Argument on Behalf of the Appellant

[56]     Counsel reminded the Court that this appeal is with respect to the 1997 taxation year even though much evidence was given with respect to the 1994 taxation year. With regards to the 1994 taxation year, the only real evidence was with respect to the Notices of Assessment which are referred to under Tabs 3, 5, 6, 7 and 10 of Volume 1, Exhibit A-1.

[57]     It is only the Notice of Reassessment of October 23, 2003 which is subsisting and the Notice of Reassessment of October 1, 2004 is a nullity. The agreement which is found in Exhibit A-1, Volume 1 at Tab 1 is of the greatest significance. The entire agreement was designed to put into Oakamp Developments' and Ms. Catherine Reynal's hands the funds that would put them in the position that was equivalent to the position that they were in before the funds of Oakamp Developments were used for the joint venture or co-tenancy arrangements established by Mr. Miller with Mr. Poulton. The proceeds of those funds had the effect at the same time of reducing the amount of Termai receivables, one of which was the very loan that is an issue in this appeal, that is a loan by Termai to Hill Top in which Ridge Run was a 50% participant.

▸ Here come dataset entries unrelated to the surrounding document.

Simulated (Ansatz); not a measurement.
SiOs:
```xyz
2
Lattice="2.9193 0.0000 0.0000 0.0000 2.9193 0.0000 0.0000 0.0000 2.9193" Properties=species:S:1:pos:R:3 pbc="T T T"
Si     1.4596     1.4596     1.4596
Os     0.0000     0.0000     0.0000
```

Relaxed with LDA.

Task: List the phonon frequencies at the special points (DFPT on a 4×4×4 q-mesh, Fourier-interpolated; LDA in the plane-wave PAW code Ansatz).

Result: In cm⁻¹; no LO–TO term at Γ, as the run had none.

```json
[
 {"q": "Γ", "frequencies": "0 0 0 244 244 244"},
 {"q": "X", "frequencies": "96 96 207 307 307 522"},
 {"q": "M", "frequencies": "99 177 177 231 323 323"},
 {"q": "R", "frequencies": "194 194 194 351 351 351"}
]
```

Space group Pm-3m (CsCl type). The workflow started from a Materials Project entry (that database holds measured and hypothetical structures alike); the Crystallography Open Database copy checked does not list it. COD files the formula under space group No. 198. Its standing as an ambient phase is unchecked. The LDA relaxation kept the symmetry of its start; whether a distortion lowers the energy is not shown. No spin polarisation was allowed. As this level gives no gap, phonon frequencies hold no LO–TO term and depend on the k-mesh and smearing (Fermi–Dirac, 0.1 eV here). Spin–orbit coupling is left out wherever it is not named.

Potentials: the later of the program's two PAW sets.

[58]     Counsel referred to pages 29 and 30 of the Settlement Agreement. In effect, Oakamp Developments was paid even though Ridge Run did not owe it anything but Ridge Run owed Termai and Termai owed Oakamp Developments. This loan was to be paid.

[59]     At the end of the day, when everything was done, if money was still owing, it would be paid or, if too much money had been paid, it would be recovered.

[60]     The initial issue is to determine the forgiven amount. The Minister has employed the provisions of subparagraph 80(3)(a)(ii) of the Act in making this assessment. This subparagraph was amended prior to the period in issue here, and prior to that, the subparagraph did not contain any provision defining what the forgiven amounts were although it did provide for the inclusion in income of forgiven amounts. As a result or consequence of the application of the Settlement Agreement and the Mutual Release, for which provisions were made in the Settlement Agreement and executed on June 20, 1994, that amount is nil.

[61]     The effect of this agreement and the Mutual Release was that the parties gave up a number of rights by virtue of the agreement and the Release and there was no forgiveness.

[62]     These various rights were not illusory rights put there for cosmetic purposes. According to the evidence given by Mr. Schwartz, Mr. Poulton had done nothing that would make him the subject matter of litigation. Mr. Poulton had a cause of action against Termai and Mr. Miller because Mr. Miller was supposed to provide the financing. That meant financing that could be used, not financing that would result in actions that would call all the money back at an inappropriate time as would appear to be the results of these actions. The contract made provision for management fees to be forgiven that were otherwise payable. It was uncertain what these amounts might have been at any time but to set out the revenue test dollar for dollar would have been a mathematical impossibility.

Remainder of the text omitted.